A common definition of a platform business model is that other people can build profitable businesses on top of the platform.
With many of the platforms being public companies, or getting ready to go public, there is a lot of earnings pressure. How do you address that pressure as a platform company? You have 3 main choices:
- raise demand side prices
- raise supply side prices
- make the platform itself more efficient
Raising the prices on the supply side is the easiest choice, and unfortunately, this is often the one the platforms pick. It’s the easiest because the supply side is generally making money on the platform rather than spending it. Also, the other two are hard to do. Raising demand side prices means you need to increase the value of your platform to those who might have money to spend. Making the platform more efficient can be a lot of work.

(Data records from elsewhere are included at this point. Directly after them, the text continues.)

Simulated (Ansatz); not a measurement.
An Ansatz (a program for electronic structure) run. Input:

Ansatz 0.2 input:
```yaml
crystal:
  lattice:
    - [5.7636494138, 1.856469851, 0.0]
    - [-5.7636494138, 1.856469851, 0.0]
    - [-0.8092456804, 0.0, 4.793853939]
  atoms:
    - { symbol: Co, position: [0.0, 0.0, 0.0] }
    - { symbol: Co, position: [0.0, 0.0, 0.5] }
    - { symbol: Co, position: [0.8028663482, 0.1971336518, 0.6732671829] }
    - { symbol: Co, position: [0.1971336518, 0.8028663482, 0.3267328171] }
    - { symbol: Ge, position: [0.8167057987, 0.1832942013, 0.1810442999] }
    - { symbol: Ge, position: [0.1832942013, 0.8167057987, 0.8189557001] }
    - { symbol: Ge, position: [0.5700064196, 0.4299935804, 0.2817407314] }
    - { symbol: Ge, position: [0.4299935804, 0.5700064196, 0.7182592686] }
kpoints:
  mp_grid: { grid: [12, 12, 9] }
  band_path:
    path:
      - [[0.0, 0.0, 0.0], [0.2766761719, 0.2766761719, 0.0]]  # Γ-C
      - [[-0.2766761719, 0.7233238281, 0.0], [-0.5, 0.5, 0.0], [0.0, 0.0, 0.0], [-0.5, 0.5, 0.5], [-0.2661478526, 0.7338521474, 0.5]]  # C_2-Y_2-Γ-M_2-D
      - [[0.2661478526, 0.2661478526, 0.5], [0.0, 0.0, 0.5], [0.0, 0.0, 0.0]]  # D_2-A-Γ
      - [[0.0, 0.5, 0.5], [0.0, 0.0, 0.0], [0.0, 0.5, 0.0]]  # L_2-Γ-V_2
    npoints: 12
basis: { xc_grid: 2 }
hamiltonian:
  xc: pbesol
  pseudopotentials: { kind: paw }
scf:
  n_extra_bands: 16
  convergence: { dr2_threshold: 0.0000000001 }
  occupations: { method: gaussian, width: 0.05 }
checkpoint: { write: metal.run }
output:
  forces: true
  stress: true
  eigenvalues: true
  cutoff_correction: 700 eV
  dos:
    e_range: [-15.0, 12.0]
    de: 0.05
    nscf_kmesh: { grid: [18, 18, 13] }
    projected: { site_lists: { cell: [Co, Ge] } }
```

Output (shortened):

But here what raising the supply side prices does: the freelancers, the drivers, the dog walkers are now making less. They aren’t raving about the platform anymore. They are considering getting a full-time job. The social change that the platforms were created to make is stalling. The new career path of working with a platform doesn’t seem trustworthy after all.
The generosity here can be very powerful. Giving those on the supply side enough reason to continue with the platform, to wait out any of the rough changes to the platform mechanics, to continue recommending Upwork or Uber to their friends.
We need to pay more attention to the people on the supply side and enable them to build profitable businesses and earn a good living for long enough to build trust with the new ways to make money. Without a healthy supply side there is no sustainable platform.